Once https://github.com/GoogleContainerTools/kaniko/issues/899 is fixed this issue should be resolved

cvgw commented 4 years ago

This should be fixed as of master@https://github.com/GoogleContainerTools/kaniko/commit/a675098b452d020bf678063a3ac2d3be84b0e545

Some assistance verifying that it is fixed would be appreciated. Thank you

mcfedr commented 4 years ago

This should be fixed as of master@a675098

Some assistance verifying that it is fixed would be appreciated. Thank you

Is there a prebuilt image from master that I can test with? it looks like gcr.io/kaniko-project/executor:latest is fixed at the last release

fredr commented 4 years ago

@mcfedr I think you can use the git hash, like gcr.io/kaniko-project/executor:a675098b452d020bf678063a3ac2d3be84b0e545

edbighead commented 4 years ago

@mcfedr you can check image versions in GCR https://console.cloud.google.com/gcr/images/kaniko-project/GLOBAL/executor?gcrImageListsize=30

edbighead commented 4 years ago

This should be fixed as of master@a675098

Some assistance verifying that it is fixed would be appreciated. Thank you

@cvgw fix is working on the latest version for me.

Dockerfile

FROM maven:3.6.2-jdk-11-slim AS build  
WORKDIR /usr/src/app  

COPY pom.xml .
RUN mvn dependency:go-offline

COPY src ./src  
RUN mvn clean package

FROM openjdk:11.0.4-jre-slim
WORKDIR /home/user

COPY --from=build /usr/src/app/target/app-0.0.1.jar /home/user/app.jar

RUN chmod +x /home/user/app.jar

ENTRYPOINT ["java", "-jar", "app.jar"]
EXPOSE 8080

kaniko output running multiple builds, changing source code INFO[0390] No cached layer found for cmd COPY --from=build /usr/src/app/target/app-0.0.1.jar /home/user/app.jar

toxsick commented 4 years ago

@cvgw works for me too. Thanks!

cvgw commented 4 years ago

Thanks everyone for the help solving and verifying this issue. Closing, but feel free to reopen if it isn't 100% fixed

stroncium commented 4 years ago

Any info on when release version lands(0.15.0?)? (I can test commit based version, but won't be able to use non-release version in production.)

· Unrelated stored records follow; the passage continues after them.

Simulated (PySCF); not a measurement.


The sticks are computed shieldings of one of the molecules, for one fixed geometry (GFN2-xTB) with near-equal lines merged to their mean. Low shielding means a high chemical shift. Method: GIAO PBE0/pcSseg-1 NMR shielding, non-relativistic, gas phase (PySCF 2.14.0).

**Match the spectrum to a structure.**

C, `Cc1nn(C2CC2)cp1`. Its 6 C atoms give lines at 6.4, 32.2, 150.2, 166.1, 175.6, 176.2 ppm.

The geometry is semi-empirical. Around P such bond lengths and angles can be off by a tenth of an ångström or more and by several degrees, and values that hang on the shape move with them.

cvgw commented 4 years ago

@stroncium plan is to release v0.15.0 this week

jamil-s commented 3 years ago

Hey folks, we're seeing the same issue on the most recent debug build. In a multi-stage build, the first layer generates a new image and yet the second layer still results to the cached version, not sure if there's been a regression in this

DXCanas commented 3 years ago

Also seeing this in latest

KasnocknDave commented 3 years ago

Also seeing this in 1.6, examples described here https://github.com/GoogleContainerTools/kaniko/issues/1348 as well.